None of us has any rights whilst we are contented to play games of ‘who am I’ and ‘look at me’ and ‘I want...’ and yet these kinds of suffering people across the world are altogether left out of our mental furniture. Rights and choices come only to those who are willing to let go of such luxuries as them being of no use great to themselves; and those rights and choices which come to them instead, are the rights and choices of others, and not those primarily and exclusively for themselves.

Is an argument – nonetheless true and historical, and logically sound – going to be labelled with incontinent, intemperate, ire and bile, by ‘contemporary thinkers’ and as being a racist argument, that says that many, by far a great majority, of persons in Britain today and of origins from British ex-colonies, and there are probably millions of these persons in Britain right now, did not these persons end up here and happily – I am glad to say it – enjoying the benefits of living in Britain, simply because their forebears were colonial subjects exploited and treated abysmally by the British?

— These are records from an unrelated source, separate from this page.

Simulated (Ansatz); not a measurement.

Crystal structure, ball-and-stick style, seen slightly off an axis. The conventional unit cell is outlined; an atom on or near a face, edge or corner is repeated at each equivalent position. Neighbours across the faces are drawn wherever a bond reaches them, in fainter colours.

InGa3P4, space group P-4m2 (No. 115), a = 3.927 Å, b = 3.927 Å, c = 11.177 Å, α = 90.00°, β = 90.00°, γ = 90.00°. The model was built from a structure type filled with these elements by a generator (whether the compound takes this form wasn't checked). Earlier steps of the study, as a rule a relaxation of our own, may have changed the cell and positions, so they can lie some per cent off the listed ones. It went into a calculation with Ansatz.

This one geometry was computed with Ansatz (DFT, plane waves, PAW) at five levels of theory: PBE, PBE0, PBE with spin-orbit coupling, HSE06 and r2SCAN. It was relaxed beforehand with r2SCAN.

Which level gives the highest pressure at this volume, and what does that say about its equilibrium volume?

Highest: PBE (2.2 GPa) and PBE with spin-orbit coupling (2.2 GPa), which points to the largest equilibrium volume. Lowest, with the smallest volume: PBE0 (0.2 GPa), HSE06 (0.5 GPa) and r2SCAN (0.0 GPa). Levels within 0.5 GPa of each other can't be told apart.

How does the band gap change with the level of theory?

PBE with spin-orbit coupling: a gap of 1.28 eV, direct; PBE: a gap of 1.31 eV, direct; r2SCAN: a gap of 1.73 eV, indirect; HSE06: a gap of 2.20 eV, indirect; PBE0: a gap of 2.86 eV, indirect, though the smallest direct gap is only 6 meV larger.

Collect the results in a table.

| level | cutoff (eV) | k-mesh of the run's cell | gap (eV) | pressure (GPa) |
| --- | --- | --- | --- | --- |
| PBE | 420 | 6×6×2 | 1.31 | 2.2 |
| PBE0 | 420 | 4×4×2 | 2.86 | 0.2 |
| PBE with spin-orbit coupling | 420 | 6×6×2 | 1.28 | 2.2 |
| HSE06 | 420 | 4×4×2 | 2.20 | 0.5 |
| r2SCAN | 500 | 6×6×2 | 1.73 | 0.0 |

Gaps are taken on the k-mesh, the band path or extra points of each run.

By the standards of the company which managed my wife’s and mine, ‘missold’ Endowment Mortgage, yes indeed, do offer these persons,if they demand it, due compensation (money, ha,ha,) but let them realise – but, but, I am not in favour of this – as a result of them accepting this compensation, let their interest and claims to British life and benefits become wholly void and forfeited.

I make the point not to be ‘nasty’ but simply to draw out the logic of historical compensations (with Dogberry we might say of them that ‘comparisons are odorous”). I’m happy that these people in Britain who are originated from ex colonies, that they are here and are some among all of Britain’s peoples making British life, for all its faults, a life better than other lives in many nations right now, and with all their faults.